The shadow of Flight 007 still darkens relations between the two superpowers, but last week both Ronald Reagan and Yuri Andropov shifted their attention to a matter of far more compelling urgency and long-run significance: the menace of nuclear weapons in Europe.

Despite the Soviet Union's egregious act of brutality in the Asian skies, the current session of talks on Intermediate-range Nuclear Forces (INF) got under way a scant five days after the 269 people aboard the Korean Air Lines jet were killed by Soviet missiles. With good reason: if Soviet and American negotiators do not reach agreement by the end of the year, the U.S. and NATO plan to counter the Soviet SS-20 missiles targeted at Western Europe with an equally formidable array of Pershing II and cruise missiles. And so far, discouragingly little progress has been made in the 22 months since the inception of the INF parleys.

While the shooting down of the aircraft had set back the Soviet Union's "peace offensive" in Europe, Reagan was still under pressure from NATO allies to show more flexibility in the INF talks. He ordered his arms-control negotiators to place a new offer on the table and planned to describe it in an address to the United Nations General Assembly early this week. In a visit to Voice of America headquarters, Reagan turned his usual Saturday radio broadcast into an unusual worldwide pitch for his arms-control proposals. His words were beamed into Asia, Europe and Africa and were to be translated into 42 languages.

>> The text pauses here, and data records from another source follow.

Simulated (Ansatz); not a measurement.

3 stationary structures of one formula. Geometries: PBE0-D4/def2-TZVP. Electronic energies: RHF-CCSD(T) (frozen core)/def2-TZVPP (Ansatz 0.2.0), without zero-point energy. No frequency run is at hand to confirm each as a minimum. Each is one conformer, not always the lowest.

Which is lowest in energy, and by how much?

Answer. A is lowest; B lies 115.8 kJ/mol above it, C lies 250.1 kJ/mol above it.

Andropov, on the other hand, warned legislators in Bonn against the planned NATO missile deployment in West Germany, arguing, "You do not want the threat of war to emanate from the territory of your country, a war that would be a hell for the whole of mankind." Communist Party officials from Soviet-bloc nations were summoned to Moscow for a conference on ways to prevent the Pershing II and cruise deployment.

Tensions between the superpowers, at the same time, were mounting over the Middle East. With U.S. Marines still under fire from Druze rebels and Syrian guns in the hills above Beirut, American warships grew more active in supporting the Lebanese government's beleaguered forces (see WORLD). Both Reagan and Secretary of State George Shultz accused the Soviets of being involved in Syria's largely successful attempts to frustrate international peace-keeping efforts in the faction-torn nation. Said a White House official: "We've seen a significantly increased likelihood of a U.S.-Soviet military confrontation in the Middle East. We are watching the situation carefully."

Friction over arms control, however, posed an even greater long-term threat to any improvement in U.S.-Soviet relations. The two rivals not only eyed each other across the INF bargaining table but were engaged in a stretch drive to win the support of uneasy Europeans, especially in West Germany. The first nine of a planned force of 108 Pershing II missiles are to be deployed in West Germany on a still undisclosed date in December. Peace groups have scheduled massive demonstrations against the deployment for Oct. 22 in Hamburg, Bonn, Stuttgart and West Berlin.